Continua

Hiroshi Sugimoto

18 Oct 2014 - 30 Jan 2015

© Hiroshi Sugimoto
Salle 37, Palais de Tokyo, Paris, 2013
gelatins-silver print
111,8 x 149,2 cm
HIROSHI SUGIMOTO
18 October 2014 - 30 January 2015

There is a double bill in Tuscany on Saturday 18 October: Castello di Ama per l’Arte contemporanea and Galleria Continua, San Gimignano / Beijing / Les Moulins are pleased to welcome one of the world’s most authoritative contemporary photographers, the Japanese artist Hiroshi Sugimoto.

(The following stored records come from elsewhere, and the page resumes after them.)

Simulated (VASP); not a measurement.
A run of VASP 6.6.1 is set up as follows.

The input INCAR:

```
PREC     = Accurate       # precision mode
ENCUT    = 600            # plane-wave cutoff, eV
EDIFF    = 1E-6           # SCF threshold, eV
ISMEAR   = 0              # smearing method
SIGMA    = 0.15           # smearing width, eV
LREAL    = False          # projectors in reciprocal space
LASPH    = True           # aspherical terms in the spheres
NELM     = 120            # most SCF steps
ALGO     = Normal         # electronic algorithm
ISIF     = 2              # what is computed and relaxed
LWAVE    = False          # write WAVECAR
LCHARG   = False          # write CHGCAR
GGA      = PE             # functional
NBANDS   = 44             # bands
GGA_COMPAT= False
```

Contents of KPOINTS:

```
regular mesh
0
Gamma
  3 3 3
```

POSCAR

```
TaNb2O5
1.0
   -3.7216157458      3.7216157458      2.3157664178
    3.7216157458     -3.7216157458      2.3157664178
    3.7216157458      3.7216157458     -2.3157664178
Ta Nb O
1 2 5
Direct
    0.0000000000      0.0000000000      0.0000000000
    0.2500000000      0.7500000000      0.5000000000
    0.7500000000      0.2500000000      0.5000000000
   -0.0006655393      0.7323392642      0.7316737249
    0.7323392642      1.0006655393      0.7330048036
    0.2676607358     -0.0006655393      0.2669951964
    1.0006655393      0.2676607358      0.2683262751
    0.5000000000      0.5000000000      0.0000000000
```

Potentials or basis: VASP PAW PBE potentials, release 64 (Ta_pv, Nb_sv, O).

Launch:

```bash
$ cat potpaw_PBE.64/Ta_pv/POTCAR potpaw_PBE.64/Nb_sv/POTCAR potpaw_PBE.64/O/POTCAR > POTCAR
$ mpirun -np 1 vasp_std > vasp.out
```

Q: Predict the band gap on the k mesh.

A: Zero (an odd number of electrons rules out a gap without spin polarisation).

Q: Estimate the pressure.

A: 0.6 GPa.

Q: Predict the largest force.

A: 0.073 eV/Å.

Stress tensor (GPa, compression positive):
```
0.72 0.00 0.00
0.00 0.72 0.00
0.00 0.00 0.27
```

The partnership between Marco Pallanti and Lorenza Sebasti – passionate art collectors and the owners of the Castello di Ama wine estate – and Galleria Continua, San Gimignano / Beijing / Les Moulins started back in 1999, giving rise to an artistic and cultural project which has seen artists of international fame producing permanent site-specific works for Ama, a small medieval jewel of a village nestling amidst the hills in the heart of the Chianti area.

Castello di Ama per l’Arte contemporanea is now being enriched by a further addition, entitled Confession of Zero, an installation conceived by Hiroshi Sugimoto especially for the collection. Situated inside the eighteenthcentury chapel of Villa Ricucci, and realized in conjunction with Galleria Continua, the work dwells on the concept of absence and the mystery of existence.

During the opening it will also be possible to visit the site-specific works produced at Ama in previous years by Michelangelo Pistoletto, Daniel Buren, Giulio Paolini, Kendell Geers, Anish Kapoor, Chen Zhen, Carlos Garaicoa, Nedko Solakov, Cristina Iglesias, Louise Bourgeois, Ilya & Emilia Kabakov, and Pascale Marthine Tayou.

In the gallery spaces at Galleria Continua Sugimoto is presenting a number of previously unshown photos from the “Theaters” series, including Cinema Teatro Nuovo (2014), a shot of the former cinema-theatre in San Gimignano where the gallery is based. There is something almost surreal about the images, in which passing time, forced into a dimension that does not belong to it, is transmuted into light that digs into the darkness, delicately bringing to the surface the elements of the surrounding scene.

The first photos in this series date to 1978, when the artist started taking pictures of the interiors of 20s and 30s American theatres converted into cinemas, such as the Radio City Music Hall of New York. The idea was to condense the course of time and the perception of space into a single moment, making the exposure time and the duration of the film screening uniform. Sugimoto describes the illumination that led him to create this series like this: “One evening I had a near-hallucinatory vision. The question-and-answer session that led up to this vision went something like this: Suppose you shoot a whole movie in a single frame? And the answer: You get a shining screen. Immediately I sprang into action, experimenting toward realizing this vision. Dressed up as a tourist, I walked into a cheap cinema in the East Village with a largeformat camera. As soon as the movie started, I fixed the shutter at a wide-open aperture, and two hours later when the movie finished, I clicked the shutter closed. That evening, I developed the film, and the vision exploded behind my eyes.”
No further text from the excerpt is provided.